Chevron Houston Marathon director speaks of Boston Marathon tragedy


The people who plan these major marathons are part of a tight community. Our own Chevron Houston Marathon committee is part of that. Four members were in Boston, some to help run the event and others to watch it. They all became witnesses to a horrific terror attack and are just starting to feel the full impact of this act of terror.

"For someone to pick this platform to do such an evil thing is disgusting," said Steven Karpas, managing director of the Chevron Houston Marathon.

Karpas has run the Boston Marathon five times and attended more than a dozen times. He was watching the race from a hotel window when the first explosion happened.

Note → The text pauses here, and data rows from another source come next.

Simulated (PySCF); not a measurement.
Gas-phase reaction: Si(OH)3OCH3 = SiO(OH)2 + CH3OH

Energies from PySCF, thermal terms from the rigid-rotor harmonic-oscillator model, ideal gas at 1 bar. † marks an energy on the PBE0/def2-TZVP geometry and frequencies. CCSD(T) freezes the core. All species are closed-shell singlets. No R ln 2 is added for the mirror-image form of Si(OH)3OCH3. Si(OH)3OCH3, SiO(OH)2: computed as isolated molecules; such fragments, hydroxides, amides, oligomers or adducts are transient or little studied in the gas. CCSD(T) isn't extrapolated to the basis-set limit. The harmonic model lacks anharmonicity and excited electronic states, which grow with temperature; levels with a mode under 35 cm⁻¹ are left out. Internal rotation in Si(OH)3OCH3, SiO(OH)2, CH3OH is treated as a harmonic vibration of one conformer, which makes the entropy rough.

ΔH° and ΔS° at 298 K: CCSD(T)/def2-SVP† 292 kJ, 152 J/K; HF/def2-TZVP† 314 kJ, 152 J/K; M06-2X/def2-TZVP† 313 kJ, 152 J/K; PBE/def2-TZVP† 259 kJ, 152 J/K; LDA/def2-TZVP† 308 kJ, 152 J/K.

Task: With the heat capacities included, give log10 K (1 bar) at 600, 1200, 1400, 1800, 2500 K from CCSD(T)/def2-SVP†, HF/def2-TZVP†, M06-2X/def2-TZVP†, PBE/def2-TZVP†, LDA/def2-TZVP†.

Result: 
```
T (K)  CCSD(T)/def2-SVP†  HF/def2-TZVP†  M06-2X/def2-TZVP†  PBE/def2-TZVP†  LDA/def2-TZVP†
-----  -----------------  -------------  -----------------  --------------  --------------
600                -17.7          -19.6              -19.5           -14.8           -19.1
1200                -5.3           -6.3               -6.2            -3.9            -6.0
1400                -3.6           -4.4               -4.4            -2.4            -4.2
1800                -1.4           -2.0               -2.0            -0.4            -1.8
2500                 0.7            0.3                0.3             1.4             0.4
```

"I was looking at the tail end of the finish line and I remember that first bang. I looked to my right and to my left to see what the next person next to me and we all pretty much did the same," Karpas said. "And no sooner thereafter, was the second bang and we started to see the chaos on the street with people just running in all directions."

Chevron Houston Marathon Diretor Brant Kotch had wandered away from his VIP seat at the finish line to pack for his flight home.

"And a woman ran in just in tears and screaming,'There've been explosions!'" Kotch told Eyewitness News.

What ensued was chaos, but Houston's race team was able to see the Boston Marathon organizers leap into action.

"People started pulling debris back; the next thing you saw was a lot of blood," said Kotch.

Houstonian Carol Kirshon was standing along the course and she saw traumatic injuries to people's lower extremities, all of them severe.

"A lot of limbs torn off, smoke, just a lot of traumatized people," she said. "Police were telling us, 'Run, run, get out of the city and leave.' But there were no cabs. There was nothing. I can still smell the air."

In spite of the devastation, Karpas believes the fact that the explosion happened near the finish line probably saved lives.

"The physicians happened to be right there with all of the ambulances and the emergency people," he said. "So if it was out on the course, I think it would have been more serious, more casualties."

Had he not left the course when he did, he could easily have been among the victims.

"Our seats that we were given passes to on the finish line are those bleachers that you see in these clips," said Karpas. "It was such a cowardly act to ruin the experience and take the lives of innocent people, ruin families. You'd have to be a twisted sick individual."

The Houston Marathon leaders were finally able to get on a late flight home Monday night. On Tuesday, they are left with lots to think about for the 42nd Houston Marathon, which is just 277 days away.

"This will cause us to again re-examine our plan going forward," Kotch said.

What the fatal terror attack will mean for future races like the marathon here is still a huge question. They are constantly looking at ways to make it safer. What is without question is that the Boston Marathon, which is such a celebrated event, will now be remembered as an event where terrorists struck.